Byte-addressable non-volatile memories (NVM) have been envisioned as a new tier in computer systems, providing memory-like performance and storage-level capacity and persistence. Because of the relatively high latency and low bandwidth of NVM (comparing with dynamic random-access memory (DRAM)), NVM is often paired with DRAM to build a heterogeneous main memory system (HMS). As a result, application data must be carefully placed to NVM and DRAM for best performance. Moreover, in a NVM-based HMS, data on NVM is not lost when the system crashes because of the non-volatility nature of NVM. However, because of the volatile caches and the processor’s reordering of instructions, data must be logged in failure-atomic transactions and explicitly flushed from caches into NVM to ensure consistency and correctness before crashes, which can cause large runtime overhead.
This dissertation focuses on building lightweight runtime systems on the NVM-based HMS to effectively manage data placement and data crash consistency. This dissertation first studies the data placement of two types of high performance computing (HPC) applications on NVM-based HMS (i.e., message passing interface (MPI) programs and task-parallel programs). The dissertation presents the Unimem and Tahoe runtimes to implement automatic and transparent data placement on NVM-based HMS for MVM-based applications and task-parallel applications, respectively.
Failure-atomic transactions are a critical mechanism for accessing and manipulating data on NVM with crash consistency. This dissertation then investigates performance problems in common transaction implementations on real NVM hardware and highlights the importance of considering NVM architecture characteristics for transaction performance. The dissertation presents ArchTM, an architecture-aware NVM transaction system.

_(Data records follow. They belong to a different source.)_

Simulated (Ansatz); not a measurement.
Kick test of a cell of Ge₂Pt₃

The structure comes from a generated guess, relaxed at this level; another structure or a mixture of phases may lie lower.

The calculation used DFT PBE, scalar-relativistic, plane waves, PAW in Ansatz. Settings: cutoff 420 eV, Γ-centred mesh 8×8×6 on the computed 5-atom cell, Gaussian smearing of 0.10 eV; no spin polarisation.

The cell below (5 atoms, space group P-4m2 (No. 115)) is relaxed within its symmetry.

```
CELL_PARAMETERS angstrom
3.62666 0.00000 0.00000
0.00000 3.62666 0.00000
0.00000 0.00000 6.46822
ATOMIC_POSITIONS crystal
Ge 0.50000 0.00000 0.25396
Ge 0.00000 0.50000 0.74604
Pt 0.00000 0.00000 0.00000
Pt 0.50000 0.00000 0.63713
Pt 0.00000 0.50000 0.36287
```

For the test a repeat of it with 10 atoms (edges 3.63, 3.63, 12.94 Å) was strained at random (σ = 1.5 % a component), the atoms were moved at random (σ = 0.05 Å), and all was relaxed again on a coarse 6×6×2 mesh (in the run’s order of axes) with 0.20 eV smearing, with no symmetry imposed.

Finally, this dissertation analyzes the cache line flushing (CLF) mechanism, which is a fundamental building block for programming NVM to ensure crash consistency. This dissertation designs and implements Ribbon to optimize CLF mechanisms through a decoupled concurrency control and proactive CLF to change cache line status. Ribbon also uses cache line coalescing as an application-specific solution for those with low dirtiness in flushed cache lines.